Basketball Supplement: Harvard men, Tigers women to dominate league

Both the men's and women's Columbia basketball teams must take on threatening opponents in the Ivy League.

By Eli Schultz

Spectator Staff Writer

Published November 11, 2011

As the tip-off of the 2011-12 season approaches, both Columbia Lions basketball programs face stiff competition within the Ivy League. A year after both teams finished in the middle of the pack, the Light Blue will have to face a talented Harvard team that is the clear favorite in the men’s field and a Princeton women’s team that has run away with the league title the past two years.

Although the Harvard men lost a one-game playoff to Princeton after the two teams finished tied with a 12-2 Ivy record at the end of last season, this year Harvard holds many advantages. The Crimson return most of its key players from their 2010-11 roster, including senior forward Keith Wright, last year’s Ivy League Player of the Year. Harvard’s men’s basketball head coach Tommy Amaker has also done an excellent job of using his high-profile status to get star players to come to Cambridge and 2011 is no exception, as the Crimson landed two three-star recruits.

“They’re a good program,” Columbia men’s basketball head coach Kyle Smith said. “They’re very well coached.”

Harvard’s team has few holes, excelling in virtually every aspect of the game.

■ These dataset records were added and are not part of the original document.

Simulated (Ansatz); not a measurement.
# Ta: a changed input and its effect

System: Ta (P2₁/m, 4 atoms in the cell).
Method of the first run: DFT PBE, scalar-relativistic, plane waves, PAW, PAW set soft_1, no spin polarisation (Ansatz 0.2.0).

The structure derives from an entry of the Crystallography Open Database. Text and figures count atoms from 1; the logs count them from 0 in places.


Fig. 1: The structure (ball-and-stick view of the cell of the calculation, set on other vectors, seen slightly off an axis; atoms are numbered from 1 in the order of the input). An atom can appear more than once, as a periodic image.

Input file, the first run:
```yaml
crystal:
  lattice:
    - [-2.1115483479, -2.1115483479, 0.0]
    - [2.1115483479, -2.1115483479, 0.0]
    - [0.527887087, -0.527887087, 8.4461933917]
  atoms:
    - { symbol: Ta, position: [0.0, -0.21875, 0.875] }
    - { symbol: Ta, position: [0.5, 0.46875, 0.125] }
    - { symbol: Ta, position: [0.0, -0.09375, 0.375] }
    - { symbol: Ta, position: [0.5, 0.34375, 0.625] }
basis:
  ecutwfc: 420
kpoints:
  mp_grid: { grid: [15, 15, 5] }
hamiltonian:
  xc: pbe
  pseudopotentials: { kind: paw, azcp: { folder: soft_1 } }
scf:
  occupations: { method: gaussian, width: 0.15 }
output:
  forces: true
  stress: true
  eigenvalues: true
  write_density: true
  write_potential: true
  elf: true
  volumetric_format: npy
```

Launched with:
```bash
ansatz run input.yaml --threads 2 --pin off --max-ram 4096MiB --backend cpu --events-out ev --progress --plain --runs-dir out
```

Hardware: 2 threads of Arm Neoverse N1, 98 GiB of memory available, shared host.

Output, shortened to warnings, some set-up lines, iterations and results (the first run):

“They play very sound defensively, they rebound the ball, they take good shots, they don’t turn it over,” Smith said. “They can play fast, they can play slow. To me, that’s the sign of a good team. They play intelligently and they’re talented.”

Harvard’s up-and-coming program has played an instrumental role in altering the men’s basketball power dynamic within the conference, challenging Penn and Princeton’s longtime dominance.

Smith sees opportunity in the shifting Ivy landscape.

“I think a rising tide brings all ships in,” Smith said. “Everyone’s like, “Hey, you know what, we can do it.””

The Lions will certainly need to play their best to beat Harvard, especially in Cambridge, where the Crimson went undefeated last year.

While Princeton’s women’s team has a lot in common with the Harvard men, unlike the Crimson, it has always been among the league’s best teams, winning at least one championship in every decade since the program’s inception. The Tigers are currently in the midst of one of their most successful stretches, having gone 27-1 within the Ivy League in the last two years. They are especially difficult to beat at home, having gone 14-0 in the last two years.

“Princeton makes it difficult, they are a great team, but it is also due to the unusual venue,” Columbia women’s basketball head coach Paul Nixon said of the Tigers’ success at home. Princeton’s arena is dome-shaped, something that Nixon said “creates for a unique shooting background.”

Nixon spoke of the difference between playing Princeton at home and away.

“In our games in my six years against Princeton, the games have been much higher scoring at Columbia and at Princeton it’s more of a defensive struggle,” Nixon said.

He also pointed out that last year’s Tiger squad was very much capable of winning on the road.

“They’re 14-0 at home, 13-1 on the road, so it’s not like when they go away from home they’re terrible,” Nixon said.

The Princeton roster is stacked from top to bottom, and it features two of the conference’s best players in senior center Devona Allgood and senior guard Lauren Edwards. Both were first team all-Ivy last year, with Allgood selected unanimously. The Tigers will also look for a big contribution from 2009-10 Ivy League Rookie of the Year and first team all-Ivy junior forward Niveen Rasheed, who is coming off an injury-shortened 2010-11 campaign.

In addition to boasting formidable star power, the Tiger roster is also very deep.

“They don’t have any one player we can focus on,” Nixon said. “You need to guard all five players that they have on the court all the time.”

Well-balanced and extremely talented, Princeton is tough to beat. The Lions have tried a number of strategies, but nothing has proved effective.

“We tried focusing just on post game, we tried focusing on trying to shut down their perimeter scoring,” Nixon said. “Nothing has worked in the last three years.”

The Light Blue held their own early in the game when they hosted the Tigers last season before ultimately losing. Columbia will try to build on this modest start and will look to play spoiler when they travel to Princeton to face the Tigers in their Ivy opener on Jan. 15. The men will first face off against Harvard in Cambridge, Mass. on Feb. 4.